The Data Warehouse Development Life Cycle
Aggregating Data For The Oracle Warehouse
Determining The Number Of Aggregate Tables
Now that we have listed the data attributes that
might become dimensions in pre-summarized tables, it becomes
apparent that pre-calculating all of the possible dimensions would
involve many possible combinations. But how many summary tables?
Let’s start with a simple example. Assume that we have four
attributes: A, B, C, and D. We would have six possible combinations
of attributes, namely, A-B, A-C, A-D, B-C, B-D, and C-D. As it turns
out, the following formula can be used to determine the number of
possible tables:
Number of dimension summary tables = (n)! / (n-2)! * 2
Where n = the number of dimension attributes
For four dimensions, we can quickly compute that there are six
summary tables that can be built against the database, as follows:
Number of dimension summary tables = (4)! / (4-2)! * 2
Number of dimension summary tables = 24 / 4
Number of dimension summary tables = 6
However, in our example, we have 10 dimensions. We can compute the
number of possible combinations of these attribute tables, as
follows:
Number of dimension summary tables = (10)! / (10-2)! * 2
Number of dimension summary tables = 3,628,800 / 40,320 * 2
Number of dimension summary tables = 3,628,800 / 80,640
Number of dimension summary tables = 45
Note: The number of combinations equals 45, but the real number of
tables we need is 90 since we must aggregate two facts. This is
because we have to perform the calculations twice--once to summarize
the total_cost fact and again for the quantity_sold fact.

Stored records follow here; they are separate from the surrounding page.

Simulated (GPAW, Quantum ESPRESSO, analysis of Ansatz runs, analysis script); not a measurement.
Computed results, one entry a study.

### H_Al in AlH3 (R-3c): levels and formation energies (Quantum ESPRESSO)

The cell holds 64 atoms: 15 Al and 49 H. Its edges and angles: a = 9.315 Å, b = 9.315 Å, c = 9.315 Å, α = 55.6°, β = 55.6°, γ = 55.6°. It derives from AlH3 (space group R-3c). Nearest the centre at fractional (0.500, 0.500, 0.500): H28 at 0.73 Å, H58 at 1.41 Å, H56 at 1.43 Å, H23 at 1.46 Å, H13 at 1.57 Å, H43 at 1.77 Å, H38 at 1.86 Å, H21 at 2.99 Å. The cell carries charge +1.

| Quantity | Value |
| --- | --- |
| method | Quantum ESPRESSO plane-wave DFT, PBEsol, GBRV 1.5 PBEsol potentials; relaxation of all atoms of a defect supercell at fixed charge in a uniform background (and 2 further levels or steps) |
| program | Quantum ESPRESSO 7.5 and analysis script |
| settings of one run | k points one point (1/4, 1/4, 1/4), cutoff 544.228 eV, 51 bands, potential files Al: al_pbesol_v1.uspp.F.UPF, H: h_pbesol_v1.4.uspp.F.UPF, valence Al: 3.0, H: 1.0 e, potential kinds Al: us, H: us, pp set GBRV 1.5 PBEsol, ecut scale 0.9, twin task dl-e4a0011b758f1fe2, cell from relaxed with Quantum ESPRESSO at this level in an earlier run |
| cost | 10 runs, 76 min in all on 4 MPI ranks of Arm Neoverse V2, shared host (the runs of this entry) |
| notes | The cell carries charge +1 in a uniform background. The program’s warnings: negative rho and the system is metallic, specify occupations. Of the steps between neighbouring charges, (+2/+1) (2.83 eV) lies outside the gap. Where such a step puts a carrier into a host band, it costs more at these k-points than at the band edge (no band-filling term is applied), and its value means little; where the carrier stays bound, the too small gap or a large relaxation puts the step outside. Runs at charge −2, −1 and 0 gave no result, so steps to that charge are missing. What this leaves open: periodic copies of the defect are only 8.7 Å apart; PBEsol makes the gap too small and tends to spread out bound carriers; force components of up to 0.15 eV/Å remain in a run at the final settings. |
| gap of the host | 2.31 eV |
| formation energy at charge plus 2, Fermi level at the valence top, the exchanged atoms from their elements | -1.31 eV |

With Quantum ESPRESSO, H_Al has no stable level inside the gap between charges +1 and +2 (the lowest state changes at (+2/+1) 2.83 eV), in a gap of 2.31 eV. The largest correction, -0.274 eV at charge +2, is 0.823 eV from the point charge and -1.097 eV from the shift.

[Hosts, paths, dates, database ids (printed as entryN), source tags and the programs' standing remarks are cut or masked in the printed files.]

Also, we will not be able to create summary hierarchies like our
Excel pivot table did in Chapter 5, so each aggregate table will be
isolated and referenced by some permutation of the dimension names.
If we are going to create 45 tables for each fact, we need to
provide meaningful names to our tables. Sample table names might
include MONTH_BY_YEAR, MONTH_BY_QUARTER, and MONTH_BY_CUSTOMER_NAME.